There’s little room for debate as to whether China’s economy is growing, since June’s trade report was released earlier this week. Exports fell by 3.1 percent from a year earlier and imports declined by 0.7 percent.

At the same time, the Japanese yen remains weak vis-à-vis the Chinese renminbi, so Japanese-made goods currently command a significant price advantage in the global market place, denting demand for Chinese-made goods.

Chinese goods have become more expensive in Japan, one of China’s three largest trading partners, knocking exports to Japan down by 5.1 percent. The yen has depreciated by more than 20 percent versus the renminbi over the past several months.

Follow up:

Exports to the European Union are still at stall speed, falling 3 percent in the first quarter of the year, then 8.3 percent in the second. Inexpensive consumer goods produced in Eastern Europe not only have a production cost advantage, transportation costs are also much lower giving them an extra edge. As the region remains mired in recession, production and transportation costs are a critical consideration for European businesses.

Exports to the US also declined by 5.4 percent, which we find a bit perplexing since Bernanke & Co. continue to proclaim that our recovery is on track.

The slipping export numbers bear some concern, since they signal the potential for a dip in employment, particularly for migrant factory workers who are a crucial source of funding for China’s more rural regions. However, we don’t find it particularly troubling.

Even Chinese manufacturers that have proven capable of blistering growth can’t create demand out of thin air. Moreover, after the recent disasters in Bangladesh that resulted in the deaths of hundreds of sweatshop workers, the European Union has been more aggressive enforcing standards aimed at ensuring the region’s companies only trade with partners that have due concern for worker safety and don’t use banned chemicals in manufacturing processes. That’s a tough certification process for many Chinese manufacturers to successfully navigate.

The slow down also lends credence to the Chinese government’s aim to rebalance the country’s economy and shift it away from a dependence on exports to more domestically focused, service-oriented activity.

Unfortunately, other emerging market nations only account for about 15 percent of Chinese exports. The Big Three — Japan, the US and the EU — remain China’s largest trading partners. Still, that’s a great indication that domestic demand in many other emerging market nations is holding up well, even as demand for natural resources is slackening. For China, that’s another tick mark in the column for economic maturity.

What we do find troubling, though, is the 0.7 percent decline in China’s June imports. That’s a solid indication that domestic demand and consumption are becoming increasingly sluggish, a bad sign for the country’s economy. Even crude oil imports fell in the first half of 2013, the first such contraction since 2009.

Nonetheless, bright spots emerged in the export data, as demand picked up from Brazil, South Africa and even India, a country suffering from growing tensions with China. Exports to other ASEAN countries also showed particular strength.

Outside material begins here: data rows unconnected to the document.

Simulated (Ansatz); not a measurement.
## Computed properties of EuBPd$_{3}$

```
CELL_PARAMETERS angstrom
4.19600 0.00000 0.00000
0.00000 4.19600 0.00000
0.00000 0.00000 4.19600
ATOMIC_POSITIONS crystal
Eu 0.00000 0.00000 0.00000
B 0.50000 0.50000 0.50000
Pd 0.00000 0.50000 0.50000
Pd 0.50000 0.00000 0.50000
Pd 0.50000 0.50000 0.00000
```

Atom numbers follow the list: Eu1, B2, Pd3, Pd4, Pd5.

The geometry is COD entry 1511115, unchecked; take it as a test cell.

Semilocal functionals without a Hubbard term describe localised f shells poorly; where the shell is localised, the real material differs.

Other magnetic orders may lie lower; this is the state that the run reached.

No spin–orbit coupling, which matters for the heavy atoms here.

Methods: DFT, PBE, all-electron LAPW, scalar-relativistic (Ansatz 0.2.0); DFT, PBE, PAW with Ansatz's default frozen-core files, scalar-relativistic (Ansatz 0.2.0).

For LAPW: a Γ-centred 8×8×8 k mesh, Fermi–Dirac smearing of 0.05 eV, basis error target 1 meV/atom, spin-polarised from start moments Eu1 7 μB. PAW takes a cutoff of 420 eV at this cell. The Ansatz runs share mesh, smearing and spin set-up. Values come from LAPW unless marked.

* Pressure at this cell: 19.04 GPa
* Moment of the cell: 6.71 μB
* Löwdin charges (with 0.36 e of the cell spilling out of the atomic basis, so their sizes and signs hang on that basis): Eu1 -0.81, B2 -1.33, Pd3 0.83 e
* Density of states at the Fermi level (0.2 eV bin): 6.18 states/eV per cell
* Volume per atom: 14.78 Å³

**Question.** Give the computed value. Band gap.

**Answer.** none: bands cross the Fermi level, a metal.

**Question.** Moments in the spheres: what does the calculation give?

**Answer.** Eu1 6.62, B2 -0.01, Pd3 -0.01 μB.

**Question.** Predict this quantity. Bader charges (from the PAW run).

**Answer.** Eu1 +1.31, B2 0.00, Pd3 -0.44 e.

Another positive sign for the Chinese economy is that copper imports hit a nine-month high last month, signaling an acceleration in global economic activity. It’s likely that some of that growth was due to arbitrage trades — copper in Shanghai traded at a premium to that in London for much of the month, making it cheaper to import the metal than buy it domestically. However, copper supply has been tightening in recent months, as the industry works through its stockpiles.

The Chinese government also recently implemented restrictions on copper financing deals in a move to curb dubious trading and capital flows. Consequently, the increased buying should be directly related to legitimate business, another potential positive sign for the economy.

So while China’s economy is clearly slowing, it’s still not down for the count. The most recent data also underscored some bright spots in other parts of the world.